Compile time (CodeRemote)

kapilsinha commented 7 months ago

Hi, Kapil here from CodeRemote. I wanted to continue our discussion from r/rust, and figured it would be easier to track here. Sounds like you're facing bad compile times here, and I'd like to see how I can help alleviate that

Venryx commented 7 months ago

Sure, tracking the timings here makes sense.

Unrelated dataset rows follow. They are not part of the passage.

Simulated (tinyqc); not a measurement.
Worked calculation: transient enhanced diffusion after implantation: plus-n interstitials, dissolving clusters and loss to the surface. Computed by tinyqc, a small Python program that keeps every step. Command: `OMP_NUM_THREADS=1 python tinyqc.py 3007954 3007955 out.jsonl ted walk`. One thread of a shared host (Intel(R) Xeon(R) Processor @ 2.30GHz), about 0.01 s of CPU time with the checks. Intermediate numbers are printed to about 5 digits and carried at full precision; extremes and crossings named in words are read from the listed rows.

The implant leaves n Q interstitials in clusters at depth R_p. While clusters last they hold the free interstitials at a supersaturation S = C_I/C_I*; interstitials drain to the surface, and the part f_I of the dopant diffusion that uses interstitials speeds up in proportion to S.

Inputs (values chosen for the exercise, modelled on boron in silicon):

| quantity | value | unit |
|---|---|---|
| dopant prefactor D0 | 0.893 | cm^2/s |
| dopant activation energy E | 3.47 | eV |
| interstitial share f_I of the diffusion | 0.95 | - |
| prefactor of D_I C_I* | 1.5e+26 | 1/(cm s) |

I profiled incremental builds (i.e. cargo [cmd], touch src/main.rs, cargo [cmd] again) in debate-map/app-server! Default compiler cargo check: 2.86 s ; My modded compiler cargo check: 2.33 s Default compiler cargo build: 6.88 s ; My modded compiler cargo build: 6.40 s I did a simple git clone and haven't messed with the code at all. There is a 17% improvement in cargo check time, but I'm not sure why you said an incremental cargo build (on the default compiler) is taking several minutes? FWIW I am running this locally on a Linux machine, sans Docker.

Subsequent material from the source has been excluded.